Only Human

Who'd be a top level referee? Abuse from players, fans & managers, constantly in the spotlight & every decision subject to trial by television. Here's Jon Allison.

It happens in pretty much every game at the top level, the whistle blows, only to be greeted with howls of derision from one team. Abuse rains in from the stands and players surround the officials, arms outstretched and mouths shouting nothing but vitriol. Eventually calm is restored, play continues, and it appears to be the end of the matter. However, there is no such mercy for the people responsible for taking charge of games. The decisions are poured over endless times on TV and in the post-match press conferences.

In a sport containing Ashley Cole, El-Hadji Diouf and Joey Barton, being the most hated men in football is quite an achievement, but Messrs Clattenburg, Busacca and Webb somehow manage it with ease. These men have never shot a university student on placement, spat into a hostile crowd or extinguished a cigar in somebody’s eye. So what is their crime in all this? Essentially it’s that they’re human and make a mistake every now and then. It is nothing too heinous when you actually think about it.

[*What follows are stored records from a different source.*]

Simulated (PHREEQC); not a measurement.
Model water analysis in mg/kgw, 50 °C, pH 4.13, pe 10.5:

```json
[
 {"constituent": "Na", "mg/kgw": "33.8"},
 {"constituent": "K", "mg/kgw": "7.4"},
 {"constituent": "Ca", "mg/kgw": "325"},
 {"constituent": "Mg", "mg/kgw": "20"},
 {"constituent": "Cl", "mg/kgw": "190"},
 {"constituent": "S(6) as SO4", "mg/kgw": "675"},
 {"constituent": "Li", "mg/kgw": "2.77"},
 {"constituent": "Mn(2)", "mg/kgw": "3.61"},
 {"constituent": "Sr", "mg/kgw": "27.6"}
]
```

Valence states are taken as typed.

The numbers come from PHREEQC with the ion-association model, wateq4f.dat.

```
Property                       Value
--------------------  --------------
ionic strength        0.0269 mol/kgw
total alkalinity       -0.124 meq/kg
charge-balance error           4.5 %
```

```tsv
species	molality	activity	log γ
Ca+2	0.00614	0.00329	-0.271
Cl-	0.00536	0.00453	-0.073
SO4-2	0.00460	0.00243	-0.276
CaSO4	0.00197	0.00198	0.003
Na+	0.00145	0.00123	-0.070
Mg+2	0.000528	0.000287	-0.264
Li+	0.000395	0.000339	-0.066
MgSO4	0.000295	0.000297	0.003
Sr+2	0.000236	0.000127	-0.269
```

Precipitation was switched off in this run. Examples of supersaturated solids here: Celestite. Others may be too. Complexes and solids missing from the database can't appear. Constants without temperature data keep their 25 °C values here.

Referees and other match officials are tasked with making hundreds of tight decisions in every game. Which way does that throw in go? Was that a foul? Was he offside? They have to make these choices in front of a baying partisan support of thousands, shrieking in horror if a close decision goes against their team, irrespective of its accuracy. These decisions are shown over and over again for the benefit of viewers at home, from several different angles and in slow motion, all of which are privileges not available to a referee.

Then there are the players themselves. Twenty-two men sent out with the expressed intention of doing absolutely anything to win. Not to play correctly, fairly or honestly, just to win. That extends to what is euphemistically called “gamesmanship”, a positively spun marketing-speak term for mild cheating. Diving, arguing every decision and even trying to intimidate the officials are all now commonplace. How often do we see a player know he had the last touch before the ball went out, then howl as though he had just been sentenced unjustly to death when the throw in goes to the other team? How often do we see defenders swarm around a referee when even the most obvious penalties are given? How often do we hear a manager say ‘I’m not normally one to criticise the referee, but…’ then proceed to slate the officials in the most blatant manner possible?

The thing is, deep down, everybody knows all of this already. We all know that our favourite targets for abuse are human, and trying their level best through frankly impossible circumstances. We also know that we are seeing these seemingly unforgiveable atrocities against mankind with the benefit of hindsight, and through lenses and angles unavailable to our bête noir. Yet when that late penalty shout is denied, we still question their parentage, we still swear retribution were we ever to meet this man in the street, and we still question their ability to do the job they are patently more qualified to do than us.

Referees are a convenient scapegoat for managers, players and fans unwilling to accept the superiority of the other team, or unable to accept a little bad luck. Suddenly gone are the memories of debateable decisions which went in favour of our team, and in their place come the inevitable conspiracy theories and false accusations of loyalty towards one team and the mock pictures on twitter. Why admit that your player made a mistake in one moment, or say that the opposition deserved the result, when you can blame the man not allowed to respond to your comments? If managers such as Sir Alex Ferguson and Jose Mourinho genuinely believe that the officials are against them, it is because they have lied through their teeth about it so much, they’ve started believing it. Really though, it is a cheap diversionary and psychological trick, designed to deflect attention from their own team’s shortcomings, pressurise referees into coming down on their side for fear of rebuke and to create a ‘siege mentality’ in the squad.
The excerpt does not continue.